By Peter Nurse
Investing.com -- Oil prices fell Friday, on course for the first quarterly drop in two years as demand fears on the back of slowing global growth outweighed the possibility of an output cut next week.
By 09:10 ET (13:10 GMT), U.S. crude futures traded 1.2% lower at $80.27 a barrel, while the Brent contract fell 1.2% to $86.12.
The crude market could post gains this week, underpinned by the dollar falling back from its recent 20-year highs, but are still on course for quarterly losses of over 20% for the first time since 2020.
The prime driver over the last three months has been the move of several major central banks, led by the U.S. Federal Reserve, to tighten interest rates aggressively to try and curb high inflation, raising concerns about a recessionary hit to demand.
These falling prices have put the spotlight firmly on next week’s meeting of the Organization of the Petroleum Exporting Countries and allies, a group known as OPEC+, with expectation growing that the leading members will authorize another output cut after last month’s modest reduction.
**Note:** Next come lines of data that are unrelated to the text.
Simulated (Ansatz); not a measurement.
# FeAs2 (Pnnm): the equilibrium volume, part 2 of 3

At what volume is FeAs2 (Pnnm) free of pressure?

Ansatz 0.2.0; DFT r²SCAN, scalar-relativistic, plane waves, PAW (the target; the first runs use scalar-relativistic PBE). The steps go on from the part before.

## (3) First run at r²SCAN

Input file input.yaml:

The top oil producers are considering lowering their output target by between 500,000 and 1 million barrels per day to support the market, Reuters reported Friday, citing sources.
The group agreed to lower their output target by 100,000 barrels a day at its September meeting, the first cut since 2020, but this provided very little support.
“The question that seems to vex the market is that oil prices, while volatile, are still near $90 (Brent). So why cut at all?” said analysts at Bank of America, in a note.
“In our view, the answer is relatively simple: steep backwardation that remains a source of volatility with each contract roll and a 3-year futures curve that has dropped $10 in recent months.”
Elsewhere, the European Union countries agreed on Friday to impose emergency levies on energy firms' windfall profits, and began talks on the potential of a bloc-wide gas price cap.
This came a day after Germany, the Eurozone’s largest economy, said it will borrow up to 200 billion euros ($198 billion) to cushion the impact of energy prices on its economy this winter.
The Baker Hughes rig count and the CFTC’s positioning data round off the week later in the session, as usual.